📚 Inequalities Key Points Review | 不等式考点精讲
Inequalities form a fundamental part of CIE A-Level Mathematics, requiring both algebraic skill and careful logical reasoning. From linear to quadratic, absolute value and rational inequalities, mastering these topics builds a strong foundation for calculus and beyond. This article reviews key concepts, standard solution methods, and common pitfalls, helping you approach any inequality problem with confidence.
不等式是CIE A-Level数学的基础内容,需要代数技巧和严密的逻辑推理。从线性不等式到二次不等式、绝对值不等式和分式不等式,掌握这些知识能为微积分及更高层次的学习打下坚实基础。本文梳理核心概念、标准解法及常见易错点,帮助大家自信应对各类不等式问题。
1. Introduction to Inequalities | 不等式简介
An inequality compares two expressions using the symbols < (less than), > (greater than), ≤ (less than or equal to) and ≥ (greater than or equal to). Unlike equations, the solution is typically a range of values, often represented on a number line or in interval notation.
不等式使用符号 <(小于)、>(大于)、≤(小于等于)和 ≥(大于等于)来比较两个表达式。与方程不同,不等式的解通常是一个数值范围,常用数轴或区间表示法来表示。
The solution set of an inequality is the collection of all real numbers that make the inequality true. For example, x > 3 means any number strictly greater than 3 forms the solution, written as (3, ∞) in interval notation.
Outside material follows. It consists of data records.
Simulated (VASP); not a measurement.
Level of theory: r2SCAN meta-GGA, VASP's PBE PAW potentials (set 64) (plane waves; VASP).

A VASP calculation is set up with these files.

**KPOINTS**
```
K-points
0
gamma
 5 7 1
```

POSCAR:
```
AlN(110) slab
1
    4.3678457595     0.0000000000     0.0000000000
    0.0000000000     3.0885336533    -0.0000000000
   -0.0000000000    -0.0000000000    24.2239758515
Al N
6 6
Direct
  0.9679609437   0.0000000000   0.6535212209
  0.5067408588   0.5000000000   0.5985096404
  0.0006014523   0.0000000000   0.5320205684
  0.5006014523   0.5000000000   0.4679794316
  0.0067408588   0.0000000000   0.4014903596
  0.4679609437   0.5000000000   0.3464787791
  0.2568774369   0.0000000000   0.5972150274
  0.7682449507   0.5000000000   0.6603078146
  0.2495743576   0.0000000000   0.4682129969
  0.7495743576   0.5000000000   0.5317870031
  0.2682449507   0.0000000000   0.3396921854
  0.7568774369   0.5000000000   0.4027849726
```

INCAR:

不等式的解集是所有使不等式成立的实数的集合。例如,x > 3 表示任何严格大于 3 的数都是解,用区间表示为 (3, ∞)。
2. Basic Properties of Inequalities | 不等式的基本性质
Understanding the algebraic rules for inequalities is crucial. If a > b, then a + c > b + c for any real number c. Adding or subtracting the same quantity from both sides does not affect the inequality sign.
理解不等式的代数运算法则至关重要。若 a > b,则对于任意实数 c 有 a + c > b + c。两边同加或同减一个数,不等号方向不变。
If both sides are multiplied or divided by a positive constant, the inequality sign remains unchanged. However, multiplying or dividing by a negative number reverses the inequality: if a > b and c < 0, then ac < bc.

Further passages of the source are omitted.